XuyangBai / D3Feat

[TensorFlow] Official implementation of CVPR'20 oral paper - D3Feat: Joint Learning of Dense Detection and Description of 3D Local Features https://arxiv.org/abs/2003.03164
MIT License
259 stars 38 forks source link

Training without GT transformation #32

Closed kidpaul94 closed 3 years ago

kidpaul94 commented 3 years ago

Hello again, Is it possible to train D3Feat without GT transformation data like how PPF-FoldNet does....?

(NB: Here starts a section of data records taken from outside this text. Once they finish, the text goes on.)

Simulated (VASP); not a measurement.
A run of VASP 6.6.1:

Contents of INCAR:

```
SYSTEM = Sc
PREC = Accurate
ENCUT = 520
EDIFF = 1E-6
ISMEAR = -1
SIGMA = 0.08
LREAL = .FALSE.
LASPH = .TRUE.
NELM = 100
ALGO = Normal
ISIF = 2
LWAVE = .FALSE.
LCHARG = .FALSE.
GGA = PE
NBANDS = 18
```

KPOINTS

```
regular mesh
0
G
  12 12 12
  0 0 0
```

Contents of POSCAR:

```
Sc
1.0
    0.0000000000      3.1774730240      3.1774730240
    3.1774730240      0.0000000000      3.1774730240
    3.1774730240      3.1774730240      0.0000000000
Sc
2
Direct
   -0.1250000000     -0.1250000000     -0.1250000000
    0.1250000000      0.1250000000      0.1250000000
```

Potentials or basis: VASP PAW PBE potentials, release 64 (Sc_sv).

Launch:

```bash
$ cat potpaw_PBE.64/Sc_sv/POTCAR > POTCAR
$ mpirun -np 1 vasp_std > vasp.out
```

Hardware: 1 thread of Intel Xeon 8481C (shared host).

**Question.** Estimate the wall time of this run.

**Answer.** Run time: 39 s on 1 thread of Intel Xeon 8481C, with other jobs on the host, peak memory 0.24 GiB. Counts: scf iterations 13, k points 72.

XuyangBai commented 3 years ago

Hi, one possible way is to use the transformed point cloud as the pseudo point cloud pairs ( e.g. you have point cloud A, you can add augmentation like Rotation, Translation, Gaussian Noise, Occlusion, etc to get another point cloud B, then you could use the A & B to generate the point-point correspondences for training) but for my experience, the results will be heavily affected by the augmentation strategies and generally perform worse than the real point cloud pairs

kidpaul94 commented 3 years ago

Thank you for your response. If that's the case, I should probably make some program for myself so that I can manually find transformation of another point cloud to the reference point cloud relatively easily. I presume that the dataset folder will just contain pair of pc.ply and pose.npy. How many training data roughly does this network need for single class (I just know pointnet does not require that many unlike Mask-RCNN or YOLO)? Excuse this newbie trying to collect ideas about this specific type of neural network. Again, thank you a lot!

XuyangBai commented 3 years ago

If that's the case, I should probably make some program for myself so that I can manually find transformation of another point cloud to the reference point cloud relatively easily. I presume that the dataset folder will just contain pair of pc.ply and pose.npy.

Yes, you may also look at some direct registration papers (e.g. DCP, RPM-Net, they are focusing on the registration of small objects from ModelNet40, and their training data is just generated by adding augmentation to the point cloud if I remember correctly, so it is quite similar with your situation.) And you can change the dataset class by 1. read a point cloud 2. sample some augmentation and apply to the point cloud to get the transformed one 3. compute point-point correspondences. In this way you do not need to save the pose.npy and the poses are generated on the fly. In this way you can also play with different augmentation strategies without generating data every time.

How many training data roughly does this network need for single class (I just know pointnet does not require that many unlike Mask-RCNN or YOLO)?

It is hard to say, but generally, it will need more data if your training data is generated by adding augmentation instead of real point cloud pairs (as"self-supervised" models are usually data-hungry). But since you can generate infinite data by adding augmentation, you may keep sampling augmentation to generate new data for training untill the network converge? I have tried such experiments longtime ago, and I find the network is very easy to overfit the training data but the performance on real data is not satisfactory.

kidpaul94 commented 3 years ago

Thank you! I'll close this issue for now.

joker-lb7 commented 1 year ago

If that's the case, I should probably make some program for myself so that I can manually find transformation of another point cloud to the reference point cloud relatively easily. I presume that the dataset folder will just contain pair of pc.ply and pose.npy.

Yes, you may also look at some direct registration papers (e.g. DCP, RPM-Net, they are focusing on the registration of small objects from ModelNet40, and their training data is just generated by adding augmentation to the point cloud if I remember correctly, so it is quite similar with your situation.) And you can change the dataset class by 1. read a point cloud 2. sample some augmentation and apply to the point cloud to get the transformed one 3. compute point-point correspondences. In this way you do not need to save the pose.npy and the poses are generated on the fly. In this way you can also play with different augmentation strategies without generating data every time.

How many training data roughly does this network need for single class (I just know pointnet does not require that many unlike Mask-RCNN or YOLO)?

It is hard to say, but generally, it will need more data if your training data is generated by adding augmentation instead of real point cloud pairs (as"self-supervised" models are usually data-hungry). But since you can generate infinite data by adding augmentation, you may keep sampling augmentation to generate new data for training untill the network converge? I have tried such experiments longtime ago, and I find the network is very easy to overfit the training data but the performance on real data is not satisfactory.

Great suggestion, but I found that these data sets contain overlap rates, how do I calculate the overlap rates in the self-made data sets? Thanks!